Never Split the Difference TLDR

One of the most insightful books that I have read in some time. Tying together psychology, sales, and negotiation all in one. The underlying concepts truly tie to today's methodologies of sales - don't try and sell someone. Ask questions. Understand people. Tactical empathy.

Here is the link if you'd like to read more

NO IS BETTER THEN YES

Though the intensity may differ from person to person, you can be sure that everyone you meet is driven by two primal urges: the need to feel safe and secure, and the need to feel in control. If you satisfy those drives, you’re in the door.

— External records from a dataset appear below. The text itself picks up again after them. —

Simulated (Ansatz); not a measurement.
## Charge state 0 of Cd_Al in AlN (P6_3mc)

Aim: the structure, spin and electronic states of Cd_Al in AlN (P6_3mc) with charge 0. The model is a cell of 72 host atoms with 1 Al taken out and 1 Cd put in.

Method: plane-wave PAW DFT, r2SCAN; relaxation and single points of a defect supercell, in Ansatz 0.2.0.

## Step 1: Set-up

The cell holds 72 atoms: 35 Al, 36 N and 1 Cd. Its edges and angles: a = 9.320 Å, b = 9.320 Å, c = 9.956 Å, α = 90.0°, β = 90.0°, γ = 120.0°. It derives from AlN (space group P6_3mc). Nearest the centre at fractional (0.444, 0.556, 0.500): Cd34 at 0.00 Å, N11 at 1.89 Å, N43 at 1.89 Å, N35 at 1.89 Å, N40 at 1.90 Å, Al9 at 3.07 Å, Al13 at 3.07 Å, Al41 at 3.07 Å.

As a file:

Saying “No” gives the speaker the feeling of safety, security, and control. 

And people are comfortable saying “No” here because it feels like self-protection. And once you’ve gotten them to say “No,” people are much more open to moving forward toward new options and ideas.


ASK HOW

If they speak they remember and internalize much easier. Ask people the right questions to get your message across - Use open ended how/what questions

How am I supposed to do that?

CONTROL WITH YOUR VOICE

When deliberating on a negotiating strategy or approach, people tend to focus all their energies on what to say or do, but it’s how we are (our general demeanor and delivery) that is both the easiest thing to enact and the most immediately effective mode of influence.

Talk low and slow like a late night radio DJ. Talking slowly and clearly you convey one idea: I’m in control. When you inflect in an upward way, you invite a response. Why? Because you’ve brought in a measure of uncertainty. You’ve made a statement sound like a question. You’ve left the door open for the other guy to take the lead, so I was careful here to be quiet, self-assured.

CREATE DEEPER CONVERSATIONS?

Verbally mirror them - repeat the last 3 words of their sentence

It's simple I know - but when you're mid conversation with someone they open up even more when you try it.

TACTICAL EMPATHY

Tactical empathy is understanding the feelings and mindset of another in the moment and also hearing what is behind those feelings so you increase your influence in all the moments that follow. It’s bringing our attention to both the emotional obstacles and the potential pathways to getting an agreement done. It’s emotional intelligence on steroids.

Once you’ve spotted an emotion you want to highlight, the next step is to label it aloud. Labels can be phrased as statements or questions. The only difference is whether you end the sentence with a downward or upward inflection. But no matter how they end, labels almost always begin with roughly the same words: 

It seems like . . . 

It sounds like . . . 

It looks like . . .

UNDERSTAND THEIR EMOTIONAL DRIVERS

But first let me leave you with a crucial lesson about loss aversion: In a tough negotiation, it’s not enough to show the other party that you can deliver the thing they want. To get real leverage, you have to persuade them that they have something concrete to lose if the deal falls through.

GIVE PEOPLE CONTROL

Ask how questions - Giving your counterpart the illusion of control by asking calibrated questions—by asking for help—is one of the most powerful tools for guiding the conversation.

But neither wants nor needs are where we start; it begins with listening, making it about the other people, validating their emotions, and creating enough trust and safety for a real conversation to begin.

THE FORMULA FOR COMMUNICATING

1. Use effective pauses

2. Use minimal encouragers - yes ok uh huh

3. Mirroring - listen and repeat back what they say

4. Labeling: give the feelings a name and identify with how they felt. “It all seems so tragically unfair, I can now see why you sound so angry.” 

5.  Paraphrase: You should repeat what they are saying back to them in your own words.  This, we told him, would powerfully show him you really do understand and aren’t merely parroting his concerns. 

6.  Summarize: A good summary is the combination of re-articulating the meaning of what is said plus the acknowledgment of the emotions underlying that meaning (paraphrasing + labeling = summary).